Government launches Canada Post review
The Canadian government has launched an independent review of Canada Post, which will aim to “help put Canada Post on a self-sustaining footing, while providing valuable services for Canadians well into the future”. Canada’s Public Services Minister Judy Foote said that the privatisation of Canada Post was not on the cards, but the review will be looking at “innovative new ideas”.
The review was formally announced yesterday (5 May).
In the first phase of the review, a four-member Task Force will “gather facts, conduct analysis and come up with viable options for postal service in Canada” and then produce a Discussion Paper in September.
After a consultation period, a Parliamentary Committee will table a report in December, and the government will announce its decision on the future of Canada Post in the spring of 2017.
The task force will be chaired by Françoise Bertrand, who has senior management positions at the Université du Québec, Télé-Québec and major consulting firms.
The other Task Force members are: Krystyna T. Hoeg, a corporate director and the former President and Chief Executive Officer of Corby Distilleries; Jim Hopson, a former Director of Education for the Qu’Appelle Valley School Division; and Marena McLaughlin, a former Deputy Commissioner of the Atlantic Region for Correctional Service Canada.
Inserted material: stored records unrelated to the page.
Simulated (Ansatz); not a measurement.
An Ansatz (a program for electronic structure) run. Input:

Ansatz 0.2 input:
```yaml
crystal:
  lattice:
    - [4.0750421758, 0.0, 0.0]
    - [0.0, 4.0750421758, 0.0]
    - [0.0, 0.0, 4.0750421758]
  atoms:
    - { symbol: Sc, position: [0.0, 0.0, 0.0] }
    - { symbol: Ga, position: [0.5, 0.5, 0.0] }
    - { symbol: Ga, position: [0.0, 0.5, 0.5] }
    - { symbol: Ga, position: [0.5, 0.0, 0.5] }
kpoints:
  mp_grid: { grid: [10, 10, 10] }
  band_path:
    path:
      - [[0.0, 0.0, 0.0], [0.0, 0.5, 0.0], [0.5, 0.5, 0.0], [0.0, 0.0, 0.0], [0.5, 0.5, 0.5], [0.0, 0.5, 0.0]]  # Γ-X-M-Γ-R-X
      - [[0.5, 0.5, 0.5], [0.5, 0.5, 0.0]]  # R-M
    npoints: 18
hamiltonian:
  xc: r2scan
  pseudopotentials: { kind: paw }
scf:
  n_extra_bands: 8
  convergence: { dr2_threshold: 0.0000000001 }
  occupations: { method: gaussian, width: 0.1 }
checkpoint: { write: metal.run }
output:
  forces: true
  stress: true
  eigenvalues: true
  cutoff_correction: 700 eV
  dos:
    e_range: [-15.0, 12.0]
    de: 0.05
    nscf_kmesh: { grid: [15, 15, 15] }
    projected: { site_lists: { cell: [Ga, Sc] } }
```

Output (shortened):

One issues that is certainly feature prominently in the review is Canada Post’s recent policy of switching from door-to-door mail deliveries to the use of community mail boxes (which help to cut delivery costs). As previously reported, the community mail box roll-out was slowed when the Liberal Party came to power last year.
When asked about the home delivery issue at the review launch yesterday, Foote replied: “”Home delivery, yes. Home delivery in what format in terms of time is another question.
“I don’t think we specified [during election campaign] in terms of home delivery being seven days a week or five days a week. We need to hear from Canadians what it is they need and Canadians are responsible and I think they will understand that it has to be at a reasonable cost.”